Re: Poor PostgreSQL scaling on Linux 2.6.25-rc5 (vs 2.6.22)

From: Peter Zijlstra
Date: Mon Mar 17 2008 - 05:28:53 EST



Nick,

We do grow the period as the load increases, and this keeps the slice
constant - although it might not be big enough for your taste (but its
tunable)

Short running tasks will indeed be very likely to be run quickly after
wakeup because wakeup's are placed left in the tree. (and when using
sleeper fairness, can get up to a whole slice bonus).

Interactivity is all about generating a scheduling pattern that is easy
on the human brain - that means predictable and preferably with lags <
40ms - as long as the interval is predictable the human brain will patch
up a lot, once it becomes erratic all is out the window. (human
perception of lags is in the 10ms range, but up to 40ms seems to do
acceptable patch up as long as its predictable).

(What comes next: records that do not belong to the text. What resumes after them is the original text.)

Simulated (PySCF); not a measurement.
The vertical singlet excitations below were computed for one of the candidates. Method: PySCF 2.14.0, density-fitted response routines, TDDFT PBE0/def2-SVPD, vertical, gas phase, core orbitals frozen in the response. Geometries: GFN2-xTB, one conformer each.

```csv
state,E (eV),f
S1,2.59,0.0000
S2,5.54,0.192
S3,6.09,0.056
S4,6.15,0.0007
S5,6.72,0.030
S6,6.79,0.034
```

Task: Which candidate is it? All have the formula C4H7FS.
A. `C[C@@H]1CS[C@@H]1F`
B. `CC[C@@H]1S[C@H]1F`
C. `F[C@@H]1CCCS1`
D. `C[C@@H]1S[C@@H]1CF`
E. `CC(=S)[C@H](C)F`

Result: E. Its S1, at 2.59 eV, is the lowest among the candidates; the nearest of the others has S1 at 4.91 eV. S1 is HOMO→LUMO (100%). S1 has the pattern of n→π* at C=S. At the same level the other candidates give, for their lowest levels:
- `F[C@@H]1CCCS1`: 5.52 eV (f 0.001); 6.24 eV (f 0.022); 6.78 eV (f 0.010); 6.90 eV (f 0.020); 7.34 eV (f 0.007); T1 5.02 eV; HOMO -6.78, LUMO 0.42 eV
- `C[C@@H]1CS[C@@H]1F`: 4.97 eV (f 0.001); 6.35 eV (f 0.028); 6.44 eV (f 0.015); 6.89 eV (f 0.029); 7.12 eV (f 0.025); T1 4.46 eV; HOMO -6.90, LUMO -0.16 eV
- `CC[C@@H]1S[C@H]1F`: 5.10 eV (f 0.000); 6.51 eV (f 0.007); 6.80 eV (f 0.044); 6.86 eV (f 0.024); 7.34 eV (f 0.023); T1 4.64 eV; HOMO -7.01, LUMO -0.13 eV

Due to current desktop bloat, its important cpu bound tasks are treated
well too. Take for instance scrolling firefox - that utterly consumes
the fastest cpus, still people expect a smooth experience. By ensuring
the scheduler behaviour degrades in a predicatable fashion, and trying
to keep the latency to a sane level.


The thing that seems to trip up this psql thing is the strict
requirement to always run the leftmost task. If all tasks have very
short runnable periods, we start interleaving between all contending
tasks. The way we're looking to solve this by weakening this leftmost
requirement so that a server/client pair can ping-pong for a while, then
switch to another pair which gets to ping-pong for a while.

This alternating pattern as opposed to the interleaving pattern is much
more friendly to the cache. And we should do it in such a manner that we
still ensure fairness and predictablilty and such.

The latest sched code contains a few patches in this direction
(.25-rc6), and they seem to have the desired effect on 1 socket single
and dual core and 8 socket single core and dual core. On quad core we
seem to have some load balance problems that destroy the workload in
other interresting ways - looking into that now.